At 08:35 ET (12:35 GMT), Brent oil futures for July rose 2.4% to $61.67 a barrel, and West Texas Intermediate crude futures rose 2.6% to $58.59 a barrel.
The crude market received a boost Tuesday after U.S. President Donald Trump said that any country buying oil or petrochemicals from Iran will be subject to secondary sanctions immediately.
Oil still near 4-year lows
However, despite Tuesday’s rebound, the market remains on edge after both benchmarks had settled at their lowest since February 2021 on Monday, driven by an OPEC+ decision over the weekend to further speed up oil production hikes for a second consecutive month, as well as demand disruptions caused by a U.S.-China trade war.
While both Washington and Beijing had signaled some openness to trade talks, no dialogue appeared to be taking place.
The trade war has been a major weight on oil prices, as markets feared that both the U.S. and China will face increased economic disruptions, hurting their appetite for oil.
A swathe of weak economic readings from the two countries, released over the past week, added to this notion.
Private purchasing managers index data released on Tuesday showed China’s services sector grew at a slower than expected pace in April. This followed weak manufacturing PMIs from last week, as well as gross domestic product data showing an unexpected contraction in the U.S. economy.
Adding to oil’s woes, the Organization of Petroleum Exporting Countries and allies, known as OPEC+, over the weekend outlined much higher production hikes than initially expected.
De-facto leader Saudi Arabia is set to lead the cartel into unwinding over two years of production cuts, with several OPEC+ members looking to increase sales volumes to offset weaker oil prices.
Banks cut crude forecasts
The recent sharp fall in crude prices has prompted a number of banks to cut their annual forecasts.
Barclays (LON:BARC) lowered its Brent crude forecast on Monday by $4 to $70 a barrel for 2025 and set its 2026 estimate at $62 a barrel, citing "a rocky road ahead for fundamentals" amid escalating trade tensions and OPEC+’s pivot in its production strategy.
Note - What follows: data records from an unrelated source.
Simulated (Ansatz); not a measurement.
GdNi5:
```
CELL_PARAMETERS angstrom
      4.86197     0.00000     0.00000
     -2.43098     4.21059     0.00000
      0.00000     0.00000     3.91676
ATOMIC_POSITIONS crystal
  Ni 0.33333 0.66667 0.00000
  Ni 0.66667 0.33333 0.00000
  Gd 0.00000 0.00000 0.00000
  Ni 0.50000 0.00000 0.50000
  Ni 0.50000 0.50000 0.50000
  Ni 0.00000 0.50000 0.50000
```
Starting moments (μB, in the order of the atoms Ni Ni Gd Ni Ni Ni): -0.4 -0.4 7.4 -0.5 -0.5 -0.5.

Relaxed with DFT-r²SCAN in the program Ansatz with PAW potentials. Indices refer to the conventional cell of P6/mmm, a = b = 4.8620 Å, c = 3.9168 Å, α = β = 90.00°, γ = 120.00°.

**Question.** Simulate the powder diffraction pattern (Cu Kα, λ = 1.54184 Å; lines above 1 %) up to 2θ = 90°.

Goldman Sachs also lowered its oil price forecast on Monday by $2-3 per barrel, as they now expect another 400,000 barrels per day production increase by OPEC+ in July.
US shale production has peaked - Diamondback (NASDAQ:FANG) Energy
U.S. shale production has likely peaked, major Texan oil and gas producer Diamondback Energy warned on Monday, as a recent decline in crude prices made increased production unprofitable.
Diamondback, which is the largest independent oil producer in the Permian Basin, warned that the U.S. oil industry was facing a tipping point from low oil prices, and that lower prices are expected to slow U.S. oil production in the coming months.
“U.S. onshore oil production has peaked and will begin to decline this quarter,” Diamondback said in a letter to shareholders, while also slashing its production and capital expenditure outlook for 2025.
U.S. oil production soared to record highs above 13 million barrels per day in 2024.
Diamondback’s warning comes in contrast to repeated calls from President Donald Trump for higher U.S. energy production.